[Gimp-user] GIMP should fork babl and GEGL



Below explains why GIMP should fork babl and GEGL for use just with GIMP:

Hacker News picked up an article from my website: The Sad State of High Bit Depth GIMP Color Management
(http://ninedegreesbelow.com/photography/sad-state-of-high-bit-depth-gimp-color-management.html)

In the Hacker News comments (https://news.ycombinator.com/item?id=8549560
), "unhammer" said:

//begin quote
From glancing over it, it seems to me like Elle Stone wants GIMP to make a rather radical shift to Do The Right Thing, while Øyvind Kolås (Pippin) values making small improvements one step at a time to avoid breaking current functionality.
//end quote

unhammer's otherwise excellent summary overlooks one very important point, which is that there is absolutely *no* current functionality in GIMP that would be broken by Doing the Right Thing, which is to give GIMP proper ICC profile color management.
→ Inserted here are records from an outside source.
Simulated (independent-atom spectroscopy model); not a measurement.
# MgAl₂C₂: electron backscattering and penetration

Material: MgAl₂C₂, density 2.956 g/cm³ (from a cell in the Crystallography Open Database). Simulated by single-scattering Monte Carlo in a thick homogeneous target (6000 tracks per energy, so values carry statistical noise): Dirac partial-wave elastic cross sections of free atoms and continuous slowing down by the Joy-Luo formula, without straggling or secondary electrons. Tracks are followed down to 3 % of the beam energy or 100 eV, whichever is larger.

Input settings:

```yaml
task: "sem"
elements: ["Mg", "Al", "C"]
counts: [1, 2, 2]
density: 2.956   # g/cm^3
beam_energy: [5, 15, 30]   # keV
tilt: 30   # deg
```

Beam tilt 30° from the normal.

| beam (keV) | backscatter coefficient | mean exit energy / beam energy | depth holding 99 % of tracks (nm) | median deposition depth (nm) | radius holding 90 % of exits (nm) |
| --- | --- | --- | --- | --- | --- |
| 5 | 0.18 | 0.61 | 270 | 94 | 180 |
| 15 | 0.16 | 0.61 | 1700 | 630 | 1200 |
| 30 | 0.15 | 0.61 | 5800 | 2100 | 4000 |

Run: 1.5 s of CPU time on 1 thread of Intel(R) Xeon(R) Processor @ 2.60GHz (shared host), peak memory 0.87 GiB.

The only caveat is that a very few GIMP UI functions really do need to be labelled as "only for device sRGB images" or in some cases "only for device NTSC images". This article lists all such functions: http://ninedegreesbelow.com/gimpgit/gimp-hard-coded-sRGB.html

Moving back to the Hacker News comments, our very own Jon Nordby ("jononor") reveals precisely where the "current functionality" that would be broken by Doing the Right Thing actually resides:

//begin quote
GEGL is developed for GIMP, and other projects. http://www.jonnor.com/2014/04/imgflo-0-1-an-image-processing... http://www.jonnor.com/2014/11/imgflo-0-2-the-grid-launched/ Disclosure: I'm a GEGL dev and the imgflo maintainer.

The 'other projects' part is one of the reasons why the proposed solution 'just strip all colorspace info, assume it is the same throughout entire processing pipeline' is not acceptable for GEGL, even if that might somewhat close to the typical usecase for GIMP.
//end quote

In other words, nothing in *GIMP* would be compromised or broken by Doing the Right Thing. However, Nordby's other projects *would* be affected. Of course his other software could be patched to assume sRGB as the image input profile, but perhaps that is something he doesn't want to do.

As an aside, by "just strip all colorspace info", Norby seems to mean replacing hard-coded sRGB parameters with equivalent parameters pulled from the user's chosen RGB working space, which is precisely the Right Thing to Do for GIMP.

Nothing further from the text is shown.